Turret winders: principle of roll change
Fully automatic roll change on a reversing winder of a packaging printing machine is a high-precision process that takes place in several steps. It is usually triggered by a signal or an automatic control as soon as the printed roll has almost reached its maximum winding diameter. The printing machine prepares for this by regulating the speed and stabilizing the material web.
Once the roll is fully wound, a cutting device—such as a serrated cross-cut knife—separates the substrate web. This cut is usually made at right angles to the web to ensure a clean separation.

The reversing disc then rotates by approximately 180°, bringing the finished roll into the removal position and simultaneously moving a new core into the winding position. This ensures that the production process continues without interruption.
The substrate web—whether paper, film, or a composite material—is then guided onto the new core and fixed in place. Maximum precision and exact alignment are crucial to ensure consistent winding quality. Once the substrate web is correctly positioned, the winding process starts again. The printing machine dynamically adjusts the speed and tension to continue the winding process optimally.

The problem with cardboard cores

Cardboard cores are normally used as winding cores, which are fitted with special adhesive tapes or adhesive coatings to securely fix the start of the web. However, this method poses considerable challenges for the recycling process and disposal systems.
Cardboard cores covered with adhesive tape—especially plastic tape—are considered mixed materials. Since the various components cannot be completely separated, they must be recycled or disposed of using complex processes. Manual removal of the plastic component is often necessary, which causes additional work and costs.
In addition, adhesive residues often remain on the cardboard even after the adhesive tape has been removed. These residues impair the quality of the recycled paper and complicate the processing process because they are not biodegradable.

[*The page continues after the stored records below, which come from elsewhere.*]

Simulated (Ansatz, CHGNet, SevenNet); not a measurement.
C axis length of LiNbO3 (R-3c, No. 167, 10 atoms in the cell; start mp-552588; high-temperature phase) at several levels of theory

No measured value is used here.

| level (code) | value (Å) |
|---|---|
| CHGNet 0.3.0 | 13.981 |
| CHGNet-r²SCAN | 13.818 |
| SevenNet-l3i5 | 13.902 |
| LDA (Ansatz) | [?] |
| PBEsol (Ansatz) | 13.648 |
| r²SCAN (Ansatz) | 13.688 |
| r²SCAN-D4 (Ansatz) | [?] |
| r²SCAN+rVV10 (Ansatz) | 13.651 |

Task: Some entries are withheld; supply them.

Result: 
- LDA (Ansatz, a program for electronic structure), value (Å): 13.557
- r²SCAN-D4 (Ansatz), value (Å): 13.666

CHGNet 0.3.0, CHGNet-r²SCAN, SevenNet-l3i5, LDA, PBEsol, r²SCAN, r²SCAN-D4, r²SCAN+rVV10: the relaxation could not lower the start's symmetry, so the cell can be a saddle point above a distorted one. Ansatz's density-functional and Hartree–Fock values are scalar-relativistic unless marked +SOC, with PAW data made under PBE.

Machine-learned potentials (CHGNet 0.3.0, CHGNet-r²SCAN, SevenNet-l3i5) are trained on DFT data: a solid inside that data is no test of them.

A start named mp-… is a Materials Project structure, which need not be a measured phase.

Another problem arises from the variety of substrates that need to be processed. Materials such as thin paper, metallized films, or thick substrates require different types of adhesive tape to ensure optimal adhesion. This not only means additional material costs, but also increased time and personnel costs for the correct selection and application of the adhesive tapes.
AST technology for contactless electrostatic roll change was developed by Enulec to enable automatic roll change on the reversing winder without the use of costly adhesive materials, without waste at the beginning and end of a roll, and without the risk of damaging the substrate web.
Thanks to this electrostatic concept, an adhesive-free roll can be produced that remains free of unwanted adhesive residues during further processing and can be unwound completely and without problems until the end. The gentle and uniform electrostatic forces minimize mechanical stress and reduce the risk of material damage. This is particularly advantageous for sensitive or thin materials such as coated paper or films.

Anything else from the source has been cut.